Thank you for your questions!
Putting the cords beside the lamms allows the lamms to pass each other when you press on a treadle. If the cord goes through both upper and lower lamms then they are more likely to hit one another when you try to open the shed wide because they are essentially tied together. This mostly happens when you are using more treadles, but when it happens, you can feel the resistance.
I have seen people move the beater back as they are weaving. I prefer advancing the weaving rather than moving the beater. It allows me to get up and look at my weaving (I often find my weaving errors when I look at my piece from the side). Depending on how large your loom is, the beater can be kind of heavy and cumbersome to move.
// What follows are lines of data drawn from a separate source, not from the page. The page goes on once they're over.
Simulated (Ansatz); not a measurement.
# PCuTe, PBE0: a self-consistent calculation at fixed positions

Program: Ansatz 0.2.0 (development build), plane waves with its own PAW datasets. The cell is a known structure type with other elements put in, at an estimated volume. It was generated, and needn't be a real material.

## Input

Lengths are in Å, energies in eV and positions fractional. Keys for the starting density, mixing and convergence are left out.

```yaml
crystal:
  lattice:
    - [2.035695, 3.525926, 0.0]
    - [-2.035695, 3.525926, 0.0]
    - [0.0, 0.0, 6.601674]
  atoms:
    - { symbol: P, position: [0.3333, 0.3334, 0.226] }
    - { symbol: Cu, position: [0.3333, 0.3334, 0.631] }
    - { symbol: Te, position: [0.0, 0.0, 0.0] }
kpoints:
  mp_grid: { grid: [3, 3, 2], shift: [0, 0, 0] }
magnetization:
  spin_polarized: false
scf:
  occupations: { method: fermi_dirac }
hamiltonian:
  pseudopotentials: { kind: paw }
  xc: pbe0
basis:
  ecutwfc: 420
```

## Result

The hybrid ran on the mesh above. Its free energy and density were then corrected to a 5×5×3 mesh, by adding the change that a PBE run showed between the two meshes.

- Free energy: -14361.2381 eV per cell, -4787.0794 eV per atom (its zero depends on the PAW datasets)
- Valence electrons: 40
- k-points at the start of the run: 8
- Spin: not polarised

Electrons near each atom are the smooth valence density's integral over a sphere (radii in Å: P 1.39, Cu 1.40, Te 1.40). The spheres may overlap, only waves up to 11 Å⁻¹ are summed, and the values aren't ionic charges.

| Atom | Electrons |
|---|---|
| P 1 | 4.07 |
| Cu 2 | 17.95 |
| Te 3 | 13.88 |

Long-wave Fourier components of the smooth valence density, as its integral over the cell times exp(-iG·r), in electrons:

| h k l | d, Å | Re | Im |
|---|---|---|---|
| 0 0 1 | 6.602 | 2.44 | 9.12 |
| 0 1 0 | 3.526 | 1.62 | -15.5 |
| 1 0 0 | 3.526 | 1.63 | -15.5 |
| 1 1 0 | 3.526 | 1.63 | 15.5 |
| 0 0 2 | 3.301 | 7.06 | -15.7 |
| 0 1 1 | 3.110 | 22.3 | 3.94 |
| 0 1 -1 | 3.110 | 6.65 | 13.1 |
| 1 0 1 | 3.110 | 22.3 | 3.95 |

Moving your beater back changes the pivot point of your beater swing. Sometimes that can effect how hard or the angle that the reed is hitting the fell line. That may be what is causing streaks. For me, often my streaks are because I don't advance my weaving enough. I am always pushing, by either over advancing or weaving beyond where I should. Meaning that I make it harder on myself to keep a consistent beat. Moral is, advance often, this will keep you closer to the weaving sweet spot and help keep your beat more consistent.
I believe the best use of the grooves in the beater cradle is when we are trying to use the last of the warp and as an adjustment if you have a longer reach and need the beater further from you to be comfortable when weaving.